Wednesday, November 24, 2010

Mumtaz Mustafa

Mumtaz Mustafa is a young woman going places in a no uncertain way. At a time when Pakistan is struggling to recover a semblance of a national identity that is not tainted by its association with violent and aggressive factions, it is rare to read a news story in the western media that presents the country in a positive light. Last month, The New York Times ran just such a story about the first New York Sufi Music Festival, a free three-hour concert in Union Square, with music from the four provinces of Pakistan. Mumtaz, who has been an art director at HarperCollins in New York since 2007, was called upon to join the Pakistani Peace Builders team who were behind the event. “The initiative,” Mumtaz shares, “was conceived as a celebration of Pakistan’s rich culture and amazing Sufi music traditions, to remind the world of some of our shared values that are both humane and life affirming.”

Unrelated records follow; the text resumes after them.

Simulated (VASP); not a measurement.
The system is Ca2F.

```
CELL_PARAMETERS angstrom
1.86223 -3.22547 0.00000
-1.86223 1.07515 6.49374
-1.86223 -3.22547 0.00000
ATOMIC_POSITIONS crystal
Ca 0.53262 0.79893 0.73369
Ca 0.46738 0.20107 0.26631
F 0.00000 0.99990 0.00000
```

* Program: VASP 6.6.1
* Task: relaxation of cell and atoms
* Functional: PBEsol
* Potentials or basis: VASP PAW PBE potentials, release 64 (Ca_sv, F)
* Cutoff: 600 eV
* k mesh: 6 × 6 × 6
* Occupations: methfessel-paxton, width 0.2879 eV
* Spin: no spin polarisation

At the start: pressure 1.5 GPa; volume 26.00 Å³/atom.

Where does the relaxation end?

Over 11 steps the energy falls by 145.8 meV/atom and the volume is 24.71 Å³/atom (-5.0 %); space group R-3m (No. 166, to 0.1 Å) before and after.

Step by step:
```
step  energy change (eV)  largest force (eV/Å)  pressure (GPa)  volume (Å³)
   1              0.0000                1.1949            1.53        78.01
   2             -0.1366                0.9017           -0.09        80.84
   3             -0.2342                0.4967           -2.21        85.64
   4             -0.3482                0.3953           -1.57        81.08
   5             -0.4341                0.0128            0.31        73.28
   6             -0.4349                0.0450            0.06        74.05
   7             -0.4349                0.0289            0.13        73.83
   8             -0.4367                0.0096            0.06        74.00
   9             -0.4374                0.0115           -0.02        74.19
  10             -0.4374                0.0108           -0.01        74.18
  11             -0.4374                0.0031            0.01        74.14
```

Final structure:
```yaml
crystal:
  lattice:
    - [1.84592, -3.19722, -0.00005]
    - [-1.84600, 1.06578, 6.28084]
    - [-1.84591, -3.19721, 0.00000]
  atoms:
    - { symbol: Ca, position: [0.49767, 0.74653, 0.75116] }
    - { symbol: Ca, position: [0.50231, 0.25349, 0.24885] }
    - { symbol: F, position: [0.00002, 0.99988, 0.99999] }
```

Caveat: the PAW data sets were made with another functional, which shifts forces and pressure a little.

For a cause such as this, taking time out from a full-time job that regularly demands long hours was a no-brainer for Mumtaz. “Any opportunity to work in the social sector is worth jumping at,” she explains. “As a successful Pakistani woman in New York City, I feel like I have been fortunate, so I try to give back.”

Mumtaz created the visual identity for the Pakistan Peace Builders; everything from the logo, stationery, stage design, banners, web and print invitations, which were distributed to every corner and borough in New York. This was obviously a project close to her heart – she had just two weeks to deliver and took it on pro bono. “We need more events like this,” Mumtaz says with urgency. “The PPB was formed after the attempted bombing in Times Square by a Pakistani-American.” Shaking her head in disbelief, she talks of how the only way to change the negative perception is by showing other sides to Pakistan, such as the Sufi festival did, presenting messages only of peace, love and tolerance. And she understands well the signifance of doing so.